When demand on a server spikes dramatically, sometimes you need to improvise to keep things online. An interesting example is provided by CCP Games, which operates EVE Online, a science fiction gaming universe in which faction of players battle with fleets of space ships.
When an enormous battle recently broke out on a node with limited resources, the engineers at EVE Online managed extraordinary server loads by using “time dilation” – altering time within the game universe to effectively throttle activity to match system resources.
EVE Online is unusual in that it functions as a single game environment, with a single copy of its universe on a massive cluster of servers. Resources for specific solar systems are supported by a particular server, with players and spaceships able to move between solar systems. That means that a burst of activity in a particular sector of the EVE Online universe can create scalability problems. Administrators can shift load by moving activity to other servers, but that interrupts the player experience, and so is not ideal when large space battles break out.

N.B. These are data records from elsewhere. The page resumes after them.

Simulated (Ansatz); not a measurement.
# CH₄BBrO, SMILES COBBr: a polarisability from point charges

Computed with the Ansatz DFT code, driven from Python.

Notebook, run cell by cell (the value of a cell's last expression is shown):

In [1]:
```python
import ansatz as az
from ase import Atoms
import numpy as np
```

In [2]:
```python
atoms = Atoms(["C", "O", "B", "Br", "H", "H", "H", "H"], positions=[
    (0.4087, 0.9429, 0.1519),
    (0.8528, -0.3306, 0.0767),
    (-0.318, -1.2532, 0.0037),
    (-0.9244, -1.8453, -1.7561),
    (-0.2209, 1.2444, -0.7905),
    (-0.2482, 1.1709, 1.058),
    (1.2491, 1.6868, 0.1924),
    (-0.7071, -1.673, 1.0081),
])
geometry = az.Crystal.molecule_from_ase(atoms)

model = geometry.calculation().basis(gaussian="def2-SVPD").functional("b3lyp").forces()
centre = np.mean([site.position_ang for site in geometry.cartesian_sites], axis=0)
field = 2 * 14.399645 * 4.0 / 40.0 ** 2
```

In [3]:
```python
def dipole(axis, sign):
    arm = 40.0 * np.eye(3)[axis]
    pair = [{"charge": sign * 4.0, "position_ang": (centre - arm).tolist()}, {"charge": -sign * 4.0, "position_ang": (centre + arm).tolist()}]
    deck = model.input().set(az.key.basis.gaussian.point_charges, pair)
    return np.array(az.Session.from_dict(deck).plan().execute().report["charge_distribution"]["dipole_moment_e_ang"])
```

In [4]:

One Bad Click Tests Capacity
A single misclick would test the system. On Jan. 27 a player accidentally “warped” an extremely valuable Titan spaceship into the midst of a large enemy fleet (more details at Penny Arcade and PC Gamer). Both sides called in reinforcements, and in short order more than 2,750 players were waging a hectic battle on a server that doesn’t normally see anywhere near that level of activity.
“The customer service duders (GMs) keep an eye out for gigantic fights like this,” recounted CCP Veritas, an engineer at CCP. “We’ve got a cluster status webpage that shows big red numbers when a node gets overloaded like it was by this fight, so it’s pretty easy to see what’s up.”
Admins isolated the battle by quickly moving non-combatants to other servers. That’s where time dilation comes in.
“A large majority of the load in large engagements is tied to the clock – modules, physics, travel, warp-outs, all of these things happen over a time period, so spacing out time will lower their load impact proportionally,” writes CCP Veritas. “So, the idea here is to slow down the game clock enough to maintain a very small queue of waiting tasklets, then when the load clears, raise time back up to normal as we can handle it. This will be done dynamically and in very fine increments; there’s no reason we can’t run at 98% time if we’re just slightly overloaded.”
The Jan. 27 event, known in EVE as the Battle of Asakai, tested that approach, but kept the game functioning until the battle was completed. ”Even though Time Dilation was pushed to its configured limit of 10%, it still allowed a more graceful degradation than the unpredictable battles of old,” CCP Veritas shared. “We’re pretty sure that without the recent efforts on the software and hardware front, such a fight of this scale would simply not have been possible.”